Bug 16895

Summary: Patch to 'table': not calling 'factor' if levels is not changed
Product: R Reporter: Suharto Anggono <suharto_anggono>
Component: WishlistAssignee: R-core <R-core>
Status: CLOSED FIXED    
Severity: enhancement CC: maechler
Priority: P5    
Version: R-devel (trunk)   
Hardware: All   
OS: All   
Attachments: In 'table' and 'addNA', call 'factor' only if levels is changed
In 'table' and 'addNA', call 'factor' only if levels is changed
In 'table', call 'factor' only if levels is changed
In 'addNA', not call 'factor' if there is NA in levels(x) and no NA in 'x'

Description Suharto Anggono 2016-05-07 15:34:53 UTC
Created attachment 2083 [details]
In 'table' and 'addNA', call 'factor' only if levels is changed

In function 'table' in R before version 2.8.0, in default case where 'exclude' is not specified, inputs that are already factors are left as is. It is not so in current R. Function 'factor' is applied.
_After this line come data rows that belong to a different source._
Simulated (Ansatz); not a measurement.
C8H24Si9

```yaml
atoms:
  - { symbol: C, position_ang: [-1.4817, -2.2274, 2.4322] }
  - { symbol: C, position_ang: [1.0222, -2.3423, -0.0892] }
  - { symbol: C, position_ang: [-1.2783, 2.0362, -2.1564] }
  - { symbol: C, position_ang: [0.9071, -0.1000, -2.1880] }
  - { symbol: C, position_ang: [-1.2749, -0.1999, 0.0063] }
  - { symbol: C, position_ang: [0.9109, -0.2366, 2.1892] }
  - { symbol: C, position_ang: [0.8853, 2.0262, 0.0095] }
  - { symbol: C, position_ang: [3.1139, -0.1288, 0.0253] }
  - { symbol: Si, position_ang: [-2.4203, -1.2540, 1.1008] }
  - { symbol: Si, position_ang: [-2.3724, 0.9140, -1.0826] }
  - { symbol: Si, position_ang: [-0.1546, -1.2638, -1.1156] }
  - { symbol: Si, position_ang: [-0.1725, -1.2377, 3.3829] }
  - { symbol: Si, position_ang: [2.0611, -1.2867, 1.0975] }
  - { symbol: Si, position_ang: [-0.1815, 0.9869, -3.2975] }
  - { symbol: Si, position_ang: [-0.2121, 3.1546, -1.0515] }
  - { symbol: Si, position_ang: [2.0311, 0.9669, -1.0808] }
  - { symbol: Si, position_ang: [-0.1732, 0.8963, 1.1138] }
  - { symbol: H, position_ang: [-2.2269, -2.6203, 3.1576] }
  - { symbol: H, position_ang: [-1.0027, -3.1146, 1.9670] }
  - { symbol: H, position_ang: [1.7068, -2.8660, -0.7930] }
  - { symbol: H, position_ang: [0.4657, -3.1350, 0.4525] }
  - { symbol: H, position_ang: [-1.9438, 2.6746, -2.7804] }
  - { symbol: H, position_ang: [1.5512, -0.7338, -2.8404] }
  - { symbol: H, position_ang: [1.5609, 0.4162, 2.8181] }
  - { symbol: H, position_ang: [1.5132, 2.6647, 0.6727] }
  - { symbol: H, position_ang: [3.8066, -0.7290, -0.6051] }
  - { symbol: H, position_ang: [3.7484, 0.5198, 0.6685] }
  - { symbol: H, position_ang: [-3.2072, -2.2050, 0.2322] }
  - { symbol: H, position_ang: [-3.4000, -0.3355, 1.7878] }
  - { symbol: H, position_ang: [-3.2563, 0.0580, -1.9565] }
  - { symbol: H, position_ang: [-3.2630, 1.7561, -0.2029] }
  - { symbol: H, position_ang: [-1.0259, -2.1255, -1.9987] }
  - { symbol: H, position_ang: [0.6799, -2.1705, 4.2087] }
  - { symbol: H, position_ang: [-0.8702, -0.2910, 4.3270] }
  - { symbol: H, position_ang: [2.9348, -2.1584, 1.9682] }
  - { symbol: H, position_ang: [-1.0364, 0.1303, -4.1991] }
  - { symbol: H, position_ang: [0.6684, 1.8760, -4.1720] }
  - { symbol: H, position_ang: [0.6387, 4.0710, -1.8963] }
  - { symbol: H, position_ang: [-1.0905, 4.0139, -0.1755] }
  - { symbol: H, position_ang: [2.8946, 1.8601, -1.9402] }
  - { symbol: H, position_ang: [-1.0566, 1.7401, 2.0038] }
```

Calling function 'factor' takes time. This patch attempts to avoid it if levels will not changed after 'factor' is applied.
Comment 1 Suharto Anggono 2016-05-07 15:37:30 UTC
Created attachment 2084 [details]
In 'table' and 'addNA', call 'factor' only if levels is changed
Comment 2 Suharto Anggono 2016-05-07 15:57:55 UTC
Created attachment 2085 [details]
In 'table', call 'factor' only if levels is changed

Patched 'addNA' by my previous patch gives different result from current 'addNA' when there is NA in 'x' and also in levels(x). So, now I don't propose it.
Comment 3 Suharto Anggono 2016-05-29 09:56:42 UTC
Created attachment 2097 [details]
In 'addNA', not call 'factor' if there is NA in levels(x) and no NA in 'x'
Comment 4 Martin Maechler 2016-05-30 12:30:08 UTC
(In reply to Suharto Anggono from comment #3)
> Created attachment 2097 [details]
> In 'addNA', not call 'factor' if there is NA in levels(x) and no NA in 'x'

Sounds reasonable and innocuous... and easily checked the speed improvement. I've committed it (to R-devel only) 
where now

ff <- gl(50,20); identical(addNA(ff), addNA(addNA(ff))); (mb <- microbenchmark(addNA(ff), addNA(addNA(ff))))
[1] TRUE
Unit: microseconds
             expr    min      lq     mean  median      uq     max neval cld
        addNA(ff) 34.265 35.8410 41.83388 37.4735 40.1605  95.200   100  a 
 addNA(addNA(ff)) 41.365 43.4155 52.41979 45.4365 55.8495 112.265   100   b
> 

and before, the double call also cost "double time".
Comment 5 Suharto Anggono 2016-05-31 15:38:17 UTC
I note here what I've just found.
If 'x' is a factor, factor(x, levels = levels(x), exclude = NULL) is different from 'x' if 'x' has duplicated levels and any position where duplicated(levels(x)) is TRUE (not the first appearance) is used. 
So, patches here change 'table'/'addNA' behavior on such a factor.
Comment 6 Martin Maechler 2016-05-31 21:10:49 UTC
(In reply to Suharto Anggono from comment #5)
> I note here what I've just found.
> If 'x' is a factor, factor(x, levels = levels(x), exclude = NULL) is
> different from 'x' if 'x' has duplicated levels and any position where
> duplicated(levels(x)) is TRUE (not the first appearance) is used. 
> So, patches here change 'table'/'addNA' behavior on such a factor.

interesting.. however (in another thread) we've recently mentioned that
factors with duplicated levels should be considered invalid.

They can always be constructed by diligent programmeRs, if necessary even via .Call(), but I think we are allowed to signal errors wherever we encounter such beasts.

Here is a relevant message from a whole thread on the topic of duplcated factor levels, and about "R core has decided .. to abolish factors with duplicated levels .. for R 2.10.0":
https://stat.ethz.ch/pipermail/r-devel/2009-May/053269.html
Comment 7 Martin Maechler 2018-08-02 19:18:10 UTC
I had implemented a version of the addNA() proposal, back then.

For table(), we have changed it too much in the mean time, and have possibly solved the problem // got the speedup in related ways.

We'd need new repr.ex's and patches if at all .. -> closing this bug report as "fixed" (we had done 1/2 of the proposal).